COPENHAGEN — Police in Denmark have confiscated the passport of a 22-year-old woman named Joanna Palani and slapped a travel ban against her after she returned to Denmark from the Iraqi Kurdistan region and Kurdish areas in Syria, known as Rojava, where she fought alongside Kurdish forces against the Islamic State.
Palani—of Iranian Kurdish background—dropped out of college in Denmark last fall to join the YPJ, the women’s branch of the Kurdish People’s Protection Units (YPG) in Syria. She fought in Kobani, the Syrian Kurdish city that was liberated from ISIS in January, and later claimed she fought with the Peshmerga of the Kurdistan Regional Government in Iraq against ISIS.
“There is a reason to believe that [Palani’s] actions may be a danger to national security,” Danish police said, according to the Danish newspaper Berlingske Tidende. "By leaving for Iraq and by receiving training in military skills she could pose a danger to national security or a substantial threat to the public order.”
Palani’s lawyer, Thorkild Høyer, rejected claims his client “posed a threat to national security.”
"It is absurd that Palani is stripped of her passport when she has been fighting against the same enemy, ISIS, as Denmark is fighting against," Høyer told Rudaw. "It is hypocritical that she is punished when so many others who are going down there to fight with IS are not stripped of their passports."
Høyer said he would dispute the decision against Palani in Danish court. “We hope that she can get her passport back,” he said.

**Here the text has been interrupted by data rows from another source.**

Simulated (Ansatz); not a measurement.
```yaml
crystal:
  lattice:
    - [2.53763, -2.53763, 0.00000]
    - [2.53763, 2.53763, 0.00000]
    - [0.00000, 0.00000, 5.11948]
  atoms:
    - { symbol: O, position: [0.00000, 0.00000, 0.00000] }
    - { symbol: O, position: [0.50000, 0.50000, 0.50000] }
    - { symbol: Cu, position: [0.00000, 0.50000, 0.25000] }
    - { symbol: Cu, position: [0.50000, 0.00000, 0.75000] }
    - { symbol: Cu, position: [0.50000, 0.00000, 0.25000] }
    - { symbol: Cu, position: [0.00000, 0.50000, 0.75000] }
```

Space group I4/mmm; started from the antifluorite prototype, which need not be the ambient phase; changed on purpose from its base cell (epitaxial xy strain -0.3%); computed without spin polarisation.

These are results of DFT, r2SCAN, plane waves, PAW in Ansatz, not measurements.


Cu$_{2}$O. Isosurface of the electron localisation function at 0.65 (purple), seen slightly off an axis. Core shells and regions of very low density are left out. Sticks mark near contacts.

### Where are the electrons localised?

Denmark is part of the international effort to arm Iraqi Kurdish forces in the fight against Islamist extremists. It has sent a 55-person military team as well as emergency aid and weapons to help the Peshmerga. The Scandinavian country is also helping with US-led airstrikes against ISIS in Iraq.
Hundreds of Kurds from the West, among them about 10 Danish Kurds, are reported to have gone to fight alongside the KRG’s Peshmerga and the YPG in Syria in their battles against ISIS.
A new Danish law that came into effect last March gives police the right to seize passports and impose travel bans on Danish citizens suspected of planning to travel to Syria or Iraq to fight. According to the Danish Security and Intelligence Service (PET), around 125 Danes are fighting in Syria.
Among the political parties in Denmark, only one has expressed support for Palani. The left-wing Unity List’s legal spokesperson, MP Pernille Skipper, told Rudaw the law is problematic
“If the basis is to take the passport from a person who has battled ISIS, the law is clearly targeting the wrong persons,” Skipper told Rudaw. “It is a huge problem that Danish citizens can be punished for fighting against ISIS, which Danish and American forces are also fighting against.”
The Unity List now wants an explanation from the Danish government to clarify how the law will be used in practice, and who precisely will be targeted.
“In Unity List, we were very worried when they presented the law, because we feared it could target the wrong persons,” Skipper said. “And now we see that it happens. And it is also why we want to find out what you can and you cannot.”
Jorn Vestergaard, professor of criminal law at the University of Copenhagen, told Rudaw “the legal situation is very murky.”
“There is no general prohibition on participating in armed conflict abroad, as long as you do not participate in terrorism, commit war crimes or violate Danish interests,” he told Rudaw.
“But on the other hand, one must not assist terrorist organizations, and the YPG is linked to the PKK, which is on the terrorist lists,” he added referring to the YPG’s connection to Turkey’s outlawed Kurdistan Workers’ Party (PKK), which is on the terrorism lists of the United States and European Union.
Though many countries have looked the other way on citizens and residents traveling abroad to fight ISIS, Palani is not the first European Kurd to be targeted for doing so.
Shilan Ozcelik, a British woman of Kurdish descent, was arrested earlier this year at London’s Stansted Airport. Her supporters say she travelled to Brussels in an attempt to try to join the YPG or YPJ. She was arrested on January 16, 2015 as she returned from Brussels.